The letter read “can you please refund $1,100.” My first reaction was ‘the Speaker is in a good mood today?’
Folks, I have no problem paying back that money but before I do, let's clear up a few things.
Everyone is saying I cost the tax-payer a lot of money for leaving the committee too early but when you look at it, I actually saved them quite a bit by not staying at one of the flashest hotels in the world (the Hilton) for four days, like the other MPs did.
Just so we are clear, I paid my return flight from Melbourne to Alice Springs out of my own pocket. I also paid for my own accommodation whilst in the Northern Territories and when I wasn’t being given complimentary kangaroo tail, I paid for my own kai.

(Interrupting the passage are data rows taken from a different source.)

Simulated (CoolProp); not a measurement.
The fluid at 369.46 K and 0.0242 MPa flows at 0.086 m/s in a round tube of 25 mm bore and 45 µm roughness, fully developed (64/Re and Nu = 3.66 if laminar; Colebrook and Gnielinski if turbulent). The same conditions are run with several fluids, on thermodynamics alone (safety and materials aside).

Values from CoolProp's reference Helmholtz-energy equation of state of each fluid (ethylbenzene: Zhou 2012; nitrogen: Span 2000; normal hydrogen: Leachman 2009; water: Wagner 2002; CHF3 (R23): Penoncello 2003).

I have no regrets for leaving the committee early and going to see first hand the situation of the Aborigines and the Australian Government’s plans to make life harder for them.
I met more Aboriginal leaders from in and around Alice Springs and I visited more of the so-called problem areas, in the two days I was there, than John Howard’s done in the last two years. Yet Howard thinks his actions to fight child abuse with an army and forcing the locals into leasing their land to him are still justifiable?
Despite comments from
Labour’s Shane Jones and Dover Samuels that I’m not the
MP for the Outback, I say that I am an MP who, unlike them,
will bring awareness to major dilemmas being faced not only
by Maori but by our indigenous brothers and sisters in other
lands. Why? Because my constituents are not the kind to sit
back and turn a blind eye to injustices. We didn’t sit
back on apartheid in South Africa and we’re not about to
ignore what’s happening across the ditch.
By going to
the outback, I was able to generate international television
exposure for the plight of the Aboriginal people.
Some folk have said, not to my face might I add, that I should have stayed back for Nia Glassie’s tangi. Maori have a saying – na koutou e tangi, na tätou katoa. When you cry, we all cry. It’s not necessary that I attend a tangi just because some nasty and malicious soul wants to score points from my absence. There are 365 days in a year and I work for my people on every one of them – including the two days I spent in Alice Springs.
And finally, do I stand by my criticisms of John Howard? Ae Märika, yes I do.